There
was this commercial airing several months back. The company running
it and the message itself aren’t really important for our discussion
here. Instead, the central concept it’s built around is what we’ll
be working with. A man is using the computer, gets a message,
and he is really excited as he shouts out to his wife that he
won the Australian lottery. She calls back asking when he ever
went to Australia or played their national lottery. (I believe
the message is something along the lines of things that seem too
good to be true generally are. Anyway…)
The
e-mails come pouring in every day around here. Dozens upon dozens
upon hundreds of them. Literally. At one time I counted over 3,000
pieces of junk e-mail arriving in under three weeks. Absolutely
none of them remotely interest me. But the thing about them that
stuns me… that central concept I mentioned a moment ago… is that
apparently, they do interest some people. There are people
out there that, if news reports are to be believed, get dragged
in by these schemes. And I’m surprised because, as a point of
reference, none of them are even as funny or creative as an Australian
lottery e-mail commercial.
They
come with spelling errors. They arrive from impossible sources.
They are loaded with approaches and tactics and stories that shouldn’t
have any conceivable chance of working. (Or… am I wrong… and all
of you do buy your drugs from people that cut and paste blurry
pictures of pill names and costs into an e-mail that has no other
text or explanation, just a blind hyperlink. If so… my bad… though
I would still suggest you think twice before responding to any
more with credit card information.)
Early
last summer I decided to keep count of the e-mails I got. I added
them up as I discarded them. By the time I stopped, I had received…
literally… over 12,000 e-mails regarding crap in under three months.
Even in March of last year, when the web site went completely
down for a while, by the I finally got things straightened out
that time I wound up with those 3,000 pieces I mentioned a moment
ago.
I
suppose a few are creative.
I
mean… you have to hand it to the people that send something out
like “here’s the story I told you about” with a link under it.

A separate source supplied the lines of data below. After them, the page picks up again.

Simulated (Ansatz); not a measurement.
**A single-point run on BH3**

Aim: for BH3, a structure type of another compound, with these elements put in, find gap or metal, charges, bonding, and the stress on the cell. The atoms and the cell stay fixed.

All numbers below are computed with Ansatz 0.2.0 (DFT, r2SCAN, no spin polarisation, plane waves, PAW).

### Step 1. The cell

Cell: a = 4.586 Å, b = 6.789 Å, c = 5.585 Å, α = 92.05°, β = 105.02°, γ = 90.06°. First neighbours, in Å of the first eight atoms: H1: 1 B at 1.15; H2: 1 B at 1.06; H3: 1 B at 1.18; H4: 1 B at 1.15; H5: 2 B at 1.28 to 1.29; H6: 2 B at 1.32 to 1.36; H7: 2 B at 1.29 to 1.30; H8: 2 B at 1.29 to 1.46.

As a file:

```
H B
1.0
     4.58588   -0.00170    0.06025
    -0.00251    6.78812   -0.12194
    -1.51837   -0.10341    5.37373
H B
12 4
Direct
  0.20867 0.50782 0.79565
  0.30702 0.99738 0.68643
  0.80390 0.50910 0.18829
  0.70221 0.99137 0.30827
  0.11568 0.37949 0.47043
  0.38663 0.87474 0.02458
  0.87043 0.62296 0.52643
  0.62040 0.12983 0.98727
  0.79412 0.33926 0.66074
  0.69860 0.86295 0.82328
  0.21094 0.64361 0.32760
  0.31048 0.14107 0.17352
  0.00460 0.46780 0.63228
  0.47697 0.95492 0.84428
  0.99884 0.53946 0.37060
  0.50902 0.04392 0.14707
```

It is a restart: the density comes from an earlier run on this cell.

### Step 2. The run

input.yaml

“The simpler, the better” is never a bad rule. I mean, we all
know we shouldn’t trust an e-mail or a link we get from people
we don’t know. Right? So there is no reason we should even consider
trying the link. Delete it. Get rid of it. Now! But maybe you
are lulled to sleep. “Oh yeah… that story they told me about!”
you think. **click**
I’m
willing to bet that at some point… maybe in the past few days,
but definitely this year… one of your lazy friends has sent you
an e-mail that fits this description: Instead of cleaning it up
so it appeared as fresh and new and from them when it arrived…
they left a string of names and e-mail addresses scrolling for
miles down the page until you finally got to the joke. Or… better
yet… they sent you something with an attachment. And when you
opened that attachment, there was an attachment from the person
that had sent it to them. And so you open the second attachment
and get another e-mail with another attachment. And you open that
attachment and the next attachment to find another attachment
that leads to an attachment.
I
delete them these days. All of them. Don’t even read them. If
you couldn’t take the time to cut and paste it into a new window
then it obviously couldn’t be so important that I have to wade
through five attachments to get to it. Buh-bye.
It
took me a while though to get that frustrated with them. And for
some of you… well… you’re not that frustrated yet and still open
them. Hence… “here’s the story I told you about” with a link under
it… and tactics like those probably work. The main point is valid…
we all get them, and some fall for them. Again… of course it’s
possible that one of our lazy friends just forwarded along this
link to us, and that maybe one of the less tech-aware people thinks
the link is legitimate.
I
show a few of them to Terry before deleting them. I want her to
understand exactly what kind of competition she’s dealing with
for my attention. Always better to be in demand goes the thinking.
Keep her on her toes.
Lately
I’ve been getting them by the dozens from young, lonely women
in foreign countries that found my e-mail address and they want
to know if I’d like to talk. (They so kindly remind me that I
sent my address to them but now don’t return their letters. Apparently,
I don’t love them any more. And they are sad. Some day, in a moment
of self-realization provided by an alternate universe, I’m going
to find out I’ve lived a much more interesting life in my younger
days than I recall.)
What
I want to know is… who are the people falling for these crappy
gimmicks? Haven’t we established… even for the biggest blockheads
in our communities… that you should always question the source
and never trust something you don’t recognize? Ok… fine… I do
get it… sure… some people around us need help. They aren’t aware
of the world flashing past them and how dangerous it can be. But
in many ways this is just another example of a greater problem.
When
I show Terry those e-mails from European babes looking for my
attention, she laughs. Then she tells me that if I don’t want
to mow the lawn, and think I can do better, I should e-mail them
back. As she leaves the room, I finish deleting them and start
wandering down the stairs to fetch the laundry.
Can
it get worse? Sure it can. The scariest part for me? When friends
pretend to know better, but forward this crap along with “it can’t
hurt” or some other amazingly stupid comment attached. And…
…actually…
Never
mind.
I’ve
been to Australia. Anyone want to buy some lottery tickets?